Tip #7 – Use the assessed supplier and gold supplier filters to narrow down your list if it’s too long.
Tip #8 – Don’t forget other platforms when sourcing. Madeinchina.com and Google can reveal factories that don’t list on Alibaba.
Tip #9 – Tradeshows are often where you will find the real winners. Many of the best suppliers won’t advertise themselves on Alibaba because it attracts too many timewasters.
Use a sourcing company to import from China
Using a professional sourcing services is by far the safest way to import from China. A good sourcing company can find manufacturers that you and your competitors cannot.
If they are based in China, they have the advantage of searching in Chinese, tapping into local connections, and utilizing their existing supplier database.
At Easy Imex, we find many of our best suppliers via tradeshows and industry connections.
We also find factories the old school way. We travel to the areas where the product is made to hunt down manufacturers who don’t list on Alibaba and the other sourcing platforms.
This is possible because towns and cities in China tend to specialize in the production of one product.
We narrow this down further by looking at the specific expertise required to manufacture a product, and the raw materials used in production.
There’re typically one or two places where all the best manufacturers will be located for our client’s product.
Once we’ve found the place, we’ll go there and visit suppliers we’ve already sourced. We’ll then drive around the city/town and ask factories that produce solely for the domestic market if they know the best export factories for this product in their town. Factories that produce only for China’s domestic market will have no issue giving you this information as it’s not taking away from their business.
Step 4. Ask Chinese suppliers for quotes
Formatting your email and initial RFQ (request for quote) correctly is crucial.
It greatly increases the response rate from factories and will simplify the process of you tracking and evaluating suppliers.
Your email should demonstrate that you are a professional operation and a potential long-term customer for the factory.
- Your email should be concise with clear calls to action
- Your email should use the correct terms for components, raw materials, and testing requirements
- Your RFQ should contain a simple product spec sheet as an attachment
For an example on how to format your emails and RFQs to factories, follow this link.
Step 5. Creating a list of potential suppliers
Typically, I begin by sourcing 10-15 suitable suppliers. I then narrow down that list to the best 3-5 suppliers based on price, quality (get samples sent to you), lead times, factory size, and compliance ability.
I suggest focusing your attention on the best 3-5 suppliers as any more than that makes it difficult and expensive to arrange samples, and to inspect the factories.
Step 6. How to verify your Chinese suppliers?
Before you choose which factory will manufacture the goods you will import from China, it is crucial to perform a quality check on best suppliers. When verifying if a supplier is right for you, consider the following questions:
Question #1 – Can the factory produce my product? Do they have experience in this product area?

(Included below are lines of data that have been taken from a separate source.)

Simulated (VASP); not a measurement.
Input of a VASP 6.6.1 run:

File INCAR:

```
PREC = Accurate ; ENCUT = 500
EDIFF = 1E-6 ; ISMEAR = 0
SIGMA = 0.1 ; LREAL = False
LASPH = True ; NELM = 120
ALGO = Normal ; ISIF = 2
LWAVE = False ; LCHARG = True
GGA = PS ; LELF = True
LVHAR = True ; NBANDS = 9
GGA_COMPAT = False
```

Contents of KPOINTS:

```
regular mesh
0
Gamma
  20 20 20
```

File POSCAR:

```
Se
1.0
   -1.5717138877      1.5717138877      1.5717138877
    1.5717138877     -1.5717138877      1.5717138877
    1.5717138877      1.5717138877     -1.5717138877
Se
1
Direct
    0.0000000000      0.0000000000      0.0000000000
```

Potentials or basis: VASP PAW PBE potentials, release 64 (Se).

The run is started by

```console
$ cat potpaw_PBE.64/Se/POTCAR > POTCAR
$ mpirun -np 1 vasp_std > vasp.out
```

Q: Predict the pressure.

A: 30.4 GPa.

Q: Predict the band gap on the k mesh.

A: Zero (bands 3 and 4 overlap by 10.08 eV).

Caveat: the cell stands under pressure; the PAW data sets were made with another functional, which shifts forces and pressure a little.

Chinese factories tend be say yes to most things. So, when you ask a Chinese factory about whether they can manufacture a product to your requirements, rarely will you get an answer of no!
If you have doubts, ask for evidence to back up any claims made by the factory
Question #2 – Are they a trading company or a manufacturer?
Trading companies are easy to spot. If they sell many goods across different product categories, they are probably a trading company.
If you want to know why you should avoid purchasing from a trading company, read this article.
Question #3 – Can you communicate effectively with the manufacturer?
If the factory is bad with communication, you probably don’t want to be dealing with them. Imagine when something goes wrong with an order and you are waiting weeks for an explanation!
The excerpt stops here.